Republic of the Philippines
SUPREME COURT
Manila

EN BANC

G.R. No. L-433             March 2, 1949

THE PEOPLE OF THE PHILIPPINES, plaintiff-appellee,
vs.
GAUDENCIO ROBLE, defendant-appellant.

Gonzalo D. David for appellant.
Assistant Solicitor General Roberto A. Gianzon and Solicitor Jaime de los Angeles for appellee.

TUASON, J.:

Charged with treason on three counts, the defendant pleaded guilty and was sentenced to death by the First Division of the People's Court sitting in Tacloban, Leyte. The correctness of the penalty is the sole question put in issue in this appeal.

The information alleges:

1. On or about March 20, 1944, in the municipality of Dalaguete, province of Cebu, Philippines with the purpose of giving and with the intent to give aid and comfort to the enemy and her military forces said accused being a member of the Philippines Constabulary did then and there wilfully unlawfully, feloniously and treasonably lead guide and accompany 10 other member of the pro-Japanese constabulary all armed like the accused and did apprehend and arrest Paulino Osorio for having helped the guerrillas and of being the Father of two guerrilla men; that the herein accused after maltreating said Paulino Osorio did detain him in the municipal jail of Dalaguete; that in the same date the accused and his companions did apprehend Melchor Campomanes and 7 other person who were also tortured for being guerrillas supporters and sympathizers and the accused herein with his firearm did shoot Melchor Campomanes killing him instantly;

2. Sometime during the month of March 1944 in the municipality of Dalaguete Province of Cebu, Philippines with the purpose of giving and with the intent to give aid and comfort to the enemy and her military forces said accused being a soldier of the Philippines Constabulary did then and there wilfully, feloniously and treasonably lead guide and accompany a patrol of 13 constabulary soldiers and did arrest and apprehend Fortunato Linares for being guerrillas and or guerrilla supporters; that said accused did tie and torture the aforesaid person and cut a portion of their ears, the tortures being so severe especially with respect to Antolin Rodriguez who effectively died as a result of said tortures administered by the accused.

3. On or about May 18, 1944, in Cebu City Philippines with the purpose of giving and with the intent to give aid and comfort to the enemy and her military forces, said accused being a soldier of the Philippines Constabulary did then and there wilfully, unlawfully feloniously and treasonable accompany a group of Constabulary soldiers all armed, to Mambaling and other parts of Cebu City and did apprehend Eleuterio Padilla, a former USAFFE soldier for being a guerrilla, and there herein accused and his companions did tie and torture said Eleuterio Padilla detain him at the Constabulary Headquarters for several days after which he was taken out and mercilessly killed on May 26, 1944 by said accused.

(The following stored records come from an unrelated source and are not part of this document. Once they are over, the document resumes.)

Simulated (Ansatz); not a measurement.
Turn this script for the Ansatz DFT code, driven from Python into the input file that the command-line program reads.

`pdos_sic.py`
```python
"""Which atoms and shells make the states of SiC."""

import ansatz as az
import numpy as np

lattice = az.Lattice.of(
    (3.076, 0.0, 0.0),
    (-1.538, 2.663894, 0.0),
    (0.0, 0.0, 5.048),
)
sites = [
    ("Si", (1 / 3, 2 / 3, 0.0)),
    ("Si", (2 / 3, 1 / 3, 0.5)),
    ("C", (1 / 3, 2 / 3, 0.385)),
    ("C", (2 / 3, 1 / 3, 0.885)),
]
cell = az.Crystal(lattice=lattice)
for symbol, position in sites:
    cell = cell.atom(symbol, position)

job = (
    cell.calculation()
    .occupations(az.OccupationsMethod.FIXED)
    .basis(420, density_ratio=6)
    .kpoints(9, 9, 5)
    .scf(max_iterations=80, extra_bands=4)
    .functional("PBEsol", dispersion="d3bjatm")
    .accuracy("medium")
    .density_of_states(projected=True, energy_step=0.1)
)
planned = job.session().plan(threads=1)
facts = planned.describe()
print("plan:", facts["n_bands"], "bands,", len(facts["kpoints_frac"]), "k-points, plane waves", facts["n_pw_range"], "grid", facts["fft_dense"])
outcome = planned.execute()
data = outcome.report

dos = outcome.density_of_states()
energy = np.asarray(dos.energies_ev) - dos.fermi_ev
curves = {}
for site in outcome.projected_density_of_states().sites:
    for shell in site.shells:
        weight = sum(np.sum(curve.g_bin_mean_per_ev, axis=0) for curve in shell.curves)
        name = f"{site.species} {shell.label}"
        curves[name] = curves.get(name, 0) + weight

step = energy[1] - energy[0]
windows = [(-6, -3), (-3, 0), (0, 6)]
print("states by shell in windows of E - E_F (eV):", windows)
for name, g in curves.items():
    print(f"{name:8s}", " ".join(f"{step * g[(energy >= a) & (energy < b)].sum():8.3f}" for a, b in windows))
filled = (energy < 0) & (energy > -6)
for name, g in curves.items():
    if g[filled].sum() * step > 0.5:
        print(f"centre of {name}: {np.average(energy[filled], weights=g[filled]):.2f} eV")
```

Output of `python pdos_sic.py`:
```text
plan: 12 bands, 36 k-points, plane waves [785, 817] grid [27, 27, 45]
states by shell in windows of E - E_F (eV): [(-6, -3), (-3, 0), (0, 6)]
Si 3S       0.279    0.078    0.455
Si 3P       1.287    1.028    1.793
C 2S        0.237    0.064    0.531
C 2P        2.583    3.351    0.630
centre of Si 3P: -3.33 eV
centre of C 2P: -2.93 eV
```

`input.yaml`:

The court held that the facts alleged in the information is a complex crime of treason with murders with the result that the penalty provided for the most serious offense was to be imposed on its maximum degree. Viewing the case from the standpoint of modifying circumstances the court believed that the same result obtained. It opined that the killing were murders qualified by treachery and aggravated by the circumstances of evident premeditation superior strength cruelty and an armed band.

We think this is error. The torture and murders set forth in the information are merged in and formed part of treason. They were in this case the overt acts which besides traitorous intention supplied a vital ingredient in the crime. Emotional or intellectual attachment and sympathy with the foe unaccompanied by the giving of aid and comfort is not treason. The defendant would not be guilty of treason if he had not committed the atrocities in question.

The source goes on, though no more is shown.